Merge lp:~gl-az/percona-xtrabackup/2.0-io-block-size into lp:percona-xtrabackup/2.0

Proposed by George Ormond Lorch III
Status: Work in progress
Proposed branch: lp:~gl-az/percona-xtrabackup/2.0-io-block-size
Merge into: lp:percona-xtrabackup/2.0
Diff against target: 234 lines (+99/-34)
3 files modified
innobackupex (+12/-1)
src/xtrabackup.cc (+52/-33)
test/t/xb_io_block_size.sh (+35/-0)
To merge this branch: bzr merge lp:~gl-az/percona-xtrabackup/2.0-io-block-size
Reviewer Review Type Date Requested Status
Alexey Kopytov (community) Needs Information
Review via email: mp+161862@code.launchpad.net

Description of the change

This implements the io-block-size option for XtraBackup and innobackupex (just for passthrough) which specifies number of pages to read/write per cycle.
Changes made:
- Increased the default from 64 pages to 256 pages (4M).
- Changed the ds_buffer size when chained behind compression to (UNIV_PAGE_SIZE * (xtrabackup_iosize + 1)), the one extra page is for any additional formatting overhead that would normally be seen in compression and xbstream.
- Corrected the retry logic in fil_cur.cc so that an individual page will be re-read up to a pre-determined number of times and for each validation failure, only that page will be re-read. Previous logic would re-read the entire block and continue counting retry failures even across failed, then successfully read pages.
- Created very simple test case that sets io-block-size to a larger value.
- Corrupt page reads are tested as part of bug766033.sh which creates a corrupted dataset and looks for the error message.
- Not tested as part of any test is a page that has been read and failed validation, then re-read and passed.

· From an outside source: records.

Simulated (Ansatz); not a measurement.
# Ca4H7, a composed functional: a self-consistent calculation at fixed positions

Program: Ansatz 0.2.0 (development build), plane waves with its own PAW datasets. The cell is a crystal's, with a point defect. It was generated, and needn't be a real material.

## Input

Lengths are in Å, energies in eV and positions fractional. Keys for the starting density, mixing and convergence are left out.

To post a comment you must log in.
Revision history for this message
George Ormond Lorch III (gl-az) wrote :

Jenkins: http://jenkins.percona.com/view/XtraBackup/job/percona-xtrabackup-2.0-param/427

Other notes:
- In recent testing on two systems, 256 pages seems to be a sweet spot with slowly increasing benefit up to about 512 pages. At 256 pages, a consistent 20-25% reduction in backup time is observed with only a very minor hit to concurrent load throughput.

Revision history for this message
Stewart Smith (stewart) wrote :

George Ormond Lorch III <email address hidden> writes:
> - Not tested as part of any test is a page that has been read and
> failed validation, then re-read and passed.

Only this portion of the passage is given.